The second virtuous dynamic of voluntary exchange is, of course, the role of prices in diffusing information about markets. The price system is a “kind of machinery for registering change, or a system of telecommunications which enables individual producers to watch merely the movement of a few pointers . . . in order to adjust their activities” (F. A. Hayek 1945, 527). Suppliers respond to competition and act on opportunities in terms of expected costs and benefits, as indicated by their awareness of market prices. The signals generated by the price system are what enable “agents to utilize their entrepreneurial talents to discover profitable instances of inefficiency and error owing to the dispersed and incomplete nature of relevant information” (Ikeda 1997, 74). This is not to suggest that market prices translate seamlessly into efficient outcomes, as in perfectly competitive markets. The search for prices may be impeded by transaction costs, which can result in price rigidities and underutilized resources (Stigler 1961). Free pension markets cannot be perfectly competitive markets, which are implausible. Neither is it to suggest that market prices are the sole source of information used by producers to make adjustments to the supply of goods and services. Prices do not “act as ‘marching orders’ telling people how to act, but they do provide a valuable prompt to decision-makers and reduce the amount of detail required in formulating their plans” (Pennington 2011, 37). PFMs typically supplement their awareness of market prices with nonprice information such as corporate earnings statements, press reports, indicators of movements in investment returns, reputation, and wisdom and foresight gained from the experience of supplying markets (Baker and Fung 2001; Mayer 2018). Market prices in this context play an important role in anchoring the individual calculations of profit and loss that bring the supply of pension fund management into greater alignment with consumer preferences.[18] Naturally, the sum of knowledge thus exchanged exceeds that of each participant by an inestimable margin. Prices are important to free pension markets, then, because they “are a fast and effective conveyor of information through a vast society in which fragmented knowledge must be coordinated” (Sowell 1980, 80).

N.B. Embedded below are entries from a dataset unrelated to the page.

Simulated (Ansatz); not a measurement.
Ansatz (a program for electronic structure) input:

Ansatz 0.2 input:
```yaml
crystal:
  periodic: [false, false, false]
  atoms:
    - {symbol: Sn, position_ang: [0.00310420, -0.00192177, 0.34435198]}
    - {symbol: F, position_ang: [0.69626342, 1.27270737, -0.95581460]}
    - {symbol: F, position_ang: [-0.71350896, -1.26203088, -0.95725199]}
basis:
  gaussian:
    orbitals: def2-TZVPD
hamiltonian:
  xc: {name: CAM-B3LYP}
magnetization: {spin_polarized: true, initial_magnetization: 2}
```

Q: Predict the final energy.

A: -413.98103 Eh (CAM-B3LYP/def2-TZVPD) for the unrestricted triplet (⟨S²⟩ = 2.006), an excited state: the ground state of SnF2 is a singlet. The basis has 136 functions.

Given the substance of these dynamics, it is not difficult to see how a free market in retirement provision would cater for the diverse circumstances and preferences of those who elect to save for their own retirement. For plan participants who prefer not to think too much about the risk probabilities of equities, bonds, and derivatives, or the respective merits of active and passive styles of investment management, there would be reliable opportunities to delegate the responsibility for such calculations to financial intermediaries and to accept responsibility for the costs. The ever-present reality of competition means that their fund managers are likely to select portfolio options that are closely aligned with consumer preferences, particularly variation in investment and retirement horizons. There would likely be substantial emphasis on “active” approaches to pension fund management since PFMs are incentivized to experiment with new or better ways of outperforming the market. As we shall see, “passive” fund management has been the default option in the regulated DC pensions of the World Bank model.[19] But there would also be opportunities for self-directed investment for those who are confident about navigating its challenges. At this point, exponents of market failure analysis will object that people’s decision-making is inherently flawed by cognitive biases that can only create welfare-diminishing outcomes (Mitchell and Utkus 2004). Such alarmism rests on a static conception of human action that fails to acknowledge individual capacities to acquire knowledge and understanding, as well as confidence with new roles and responsibilities (Rizzo and Whitman 2020). Where plan participants require further protection against private pension failure, we should note the argument that voluntary exchange is not devoid of appropriate oversight and regulation (Stringham 2015). Freed from the demands of government regulation, we might expect PFMs to contract into voluntary self-governance up to the point where marginal benefit is equivalent to marginal cost. Such rules are best developed by means of trial, error, and consensus, not coercively imposed standards of conduct.
By inhibiting competition, coercive intrusion in the market results in fundamentally different outcomes. Its welfare-diminishing consequences are, according to the public choice account of regulation failure, a direct consequence of political rent creation. To obtain its benefits, suppliers must direct benefits to political actors, and such expenditures “represent resources diverted from the production of new wealth to the transfer of existing wealth from purchasers to sellers” (McChesney 1997, 13). The Austrian critique of interventionism augments this analysis by emphasizing its tendency to stifle innovation, for nothing within the “regulatory process seems able to simulate, even remotely well, the discovery process that is so integral to unregulated markets” (Kirzner 1985, 141). As well as impeding the discovery of new opportunities to satisfy consumer preferences, regulation fosters the discovery of opportunities that would be superfluous in free markets. By stifling competition, the imposition of binding regulatory requirements results in “a pattern of consequences different from and, most plausibly, less desirable than would have occurred in an unregulated market” (Kirzner 1985, 145).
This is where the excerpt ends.